I’ve blogged quite a bit about Rwandan food. So far everything has been amazing - perfectly seasoned root vegetables, delicious and savory meats, and incredibly flavorful drinks. However, there’s one beverage I haven’t had the opportunity to taste as much as I would like, and that’s coffee. That would change today - we were going to visit a free trade coffee shop, and learn about the various types of coffee found in Rwanda.
Around mid-afternoon we visited the coffee shop. It was impressively upscale, akin to a fancy coffee shop in the US. The smell of coffee was deep, rich, and intoxicating - I almost believed you could get caffeinated off the smell alone. I didn’t need to worry about that though, as there was plenty of coffee for sale. I quickly ordered a plain black coffee to satisfy my craving for caffeine.
I barely had time to take a sip before our delegation was ushered into a smaller room for a master class in coffee tasting. We sampled coffee from five different regions of Rwanda - North, South, East, West, and Central. We were told to rate them on a chart based on numerous factors, including bitterness, sweetness, aftertaste, mouth feel, etc. I never realized there were so many different factors that went into a good cup of coffee! It quickly made me realize that I’m a HUGE amateur when it comes to coffee drinking - there are so many subtleties that I was unable to identify (but I was still enjoying myself!)
Naturally, my bag was packed full with several bags of coffee after the experience. The hiking yesterday was my favorite experience by far, but this is taking a close second - and I have many gifts to distribute to my friends back home!!!
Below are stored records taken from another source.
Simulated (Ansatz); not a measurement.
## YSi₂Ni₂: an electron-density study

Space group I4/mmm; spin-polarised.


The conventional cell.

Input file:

I am traveling to Rwanda with the intent of a sponge - I want to absorb as many unique experiences as I possibly can, and bring them back to share with my culture. I am a multifaceted artist, and Rwanda is a treasure trove of valuable experiences to draw inspiration from. As a visual artist, I look forward to seeing unique handmade art, and letting it inspire an artistic vision. As a musician, I look forward to hearing vastly different than what I’m used to, and letting that inspire music from my soul. And as a teacher, I’m looking to see teaching methods different than what I have known. I want to bring these gifts back and share them with my culture.